Black Mirror - clever writing or me being cynical

Black Mirror - clever writing or me being cynical - High angle of crop unrecognizable black female teacher explaining task to focused little schoolboy sitting at desk near attentive Asian classmate writing in notebook

In the Black Mirror episode titled "Black Museum" (Season 4, Episode 6), when the character Nish is introduced to Rolo, he says

Nice accent, you from Australia?

To which she replies;

Nah, I'm from Britain.

As soon as she said this, my first thought was "Damn, that is bad. No one would say they are from Britain. She would say she is from England." If he asked her "Are you Australian?" then she might reply "No, I am British", but I wouldn't think anyone would from England, Scotland, or Wales would say they are from Britain.

My initial thought was that it was an "Americanism" in that the writer just generalised three individual countries as being one, however at the end of the episode when a twist is revealed, I wondered if this was actually a really bit of clever writing by Charlie Brooker? Did he put in this deliberate mistake (in my opinion)? Or am I just wrong and some people do say that they are from Britain?



Best Answer

From the perspective of an Englishman...

I can't provide citations for this, but over the years there has been more ... pressure might be too strong a word, but encouragement from all sides, government, media, that we are all now British not English. It's what you put on forms, official or otherwise, it's what is offered in drop-menus for anything that needs a nationality.
English isn't there as an option [neither is Welsh or Scottish].

When I was asked in the US [oh, yes, it happens a lot] if I was Australian [how they can confuse the two will elude me forever] I would answer that I'm English...
... but that was 20 years ago, since I was last in the States.

I do get the feeling that British would be first to hit my lips these days.

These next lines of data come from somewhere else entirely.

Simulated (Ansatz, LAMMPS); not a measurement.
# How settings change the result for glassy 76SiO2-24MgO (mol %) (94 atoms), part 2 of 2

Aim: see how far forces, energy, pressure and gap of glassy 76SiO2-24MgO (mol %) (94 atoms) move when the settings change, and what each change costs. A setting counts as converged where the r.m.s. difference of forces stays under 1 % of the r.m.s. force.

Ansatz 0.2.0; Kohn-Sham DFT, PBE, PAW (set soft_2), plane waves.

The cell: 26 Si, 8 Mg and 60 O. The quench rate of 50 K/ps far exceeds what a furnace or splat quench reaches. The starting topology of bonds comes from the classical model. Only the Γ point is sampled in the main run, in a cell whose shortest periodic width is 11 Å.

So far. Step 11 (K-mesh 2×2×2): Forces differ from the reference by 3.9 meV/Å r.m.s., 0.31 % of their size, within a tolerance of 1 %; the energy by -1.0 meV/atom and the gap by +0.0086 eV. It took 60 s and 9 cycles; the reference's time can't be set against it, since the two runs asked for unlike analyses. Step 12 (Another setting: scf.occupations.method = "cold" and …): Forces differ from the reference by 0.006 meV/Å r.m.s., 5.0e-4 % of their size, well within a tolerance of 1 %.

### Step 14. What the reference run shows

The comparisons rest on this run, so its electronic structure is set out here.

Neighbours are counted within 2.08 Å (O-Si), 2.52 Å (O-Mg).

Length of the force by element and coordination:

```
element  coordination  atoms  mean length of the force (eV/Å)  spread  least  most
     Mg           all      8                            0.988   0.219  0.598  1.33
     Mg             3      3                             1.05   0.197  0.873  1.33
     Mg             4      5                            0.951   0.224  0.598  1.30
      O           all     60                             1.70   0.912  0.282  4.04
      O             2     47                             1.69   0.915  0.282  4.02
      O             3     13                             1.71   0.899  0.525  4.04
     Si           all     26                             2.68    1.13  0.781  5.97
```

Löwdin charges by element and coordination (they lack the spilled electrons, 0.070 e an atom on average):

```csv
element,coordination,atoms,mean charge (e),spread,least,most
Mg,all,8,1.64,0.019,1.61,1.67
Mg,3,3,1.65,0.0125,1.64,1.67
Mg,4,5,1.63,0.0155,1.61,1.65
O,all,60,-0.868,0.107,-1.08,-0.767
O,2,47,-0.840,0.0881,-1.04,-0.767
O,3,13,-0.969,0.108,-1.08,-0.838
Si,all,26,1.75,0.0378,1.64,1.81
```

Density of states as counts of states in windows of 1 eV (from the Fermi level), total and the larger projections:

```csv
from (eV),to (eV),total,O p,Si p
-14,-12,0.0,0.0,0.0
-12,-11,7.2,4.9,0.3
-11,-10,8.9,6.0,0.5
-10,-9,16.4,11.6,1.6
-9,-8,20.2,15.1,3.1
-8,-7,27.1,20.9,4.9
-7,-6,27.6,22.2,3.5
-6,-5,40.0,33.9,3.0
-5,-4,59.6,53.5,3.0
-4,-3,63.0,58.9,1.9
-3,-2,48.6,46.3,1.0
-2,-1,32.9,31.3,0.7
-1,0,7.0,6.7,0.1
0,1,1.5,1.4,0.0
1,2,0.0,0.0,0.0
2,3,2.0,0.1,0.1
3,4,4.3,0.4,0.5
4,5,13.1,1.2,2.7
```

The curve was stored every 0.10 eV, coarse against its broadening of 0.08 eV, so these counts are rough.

There is the additional point that the actress's British accent is very much a modern Southern/London 'street/youth' accent and the glottal stop in "Bri ' ain" just hit the spot sonically better than "England" would have done.

In the UK, there is a great awareness of accents and the geographical distance between them. As a Northerner, if I'm speaking to another Northerner, I'll be specific about Northern accents and their respective towns/areas. If I'm speaking to a Southerner [my partner, for instance] you accept that they really can't tell the difference to such small degrees, so you broaden these areas. Living with this large set of accent distinctions in what is, compared to the US, a tiny area gives the average Brit a good sense of 'when to be specific and when to generalise'. We probably do it sub-consciously.

Regarding comments already posted - there is an additional consideration.
The question was specifically "Are you from [country]?".
The answer to that question is "No, I am from [country]".
The character is replying directly to the form of the question. She also has sufficient command of specific regional English to be able to achieve a very very convincing accent; she would be unlikely to slip up.

Were we still in the days of the Raj, then the answer would probably be [imagine stiff upper lip] "By god, no, I'm English!" with an implication that for anyone to assume otherwise is just because they don't know any better, being foreign.
That mental attitude [fortunately] doesn't survive to this modern day, and may do even less in the future...

...and bear in mind that all Black Mirror stories take place at some indeterminate time in the future.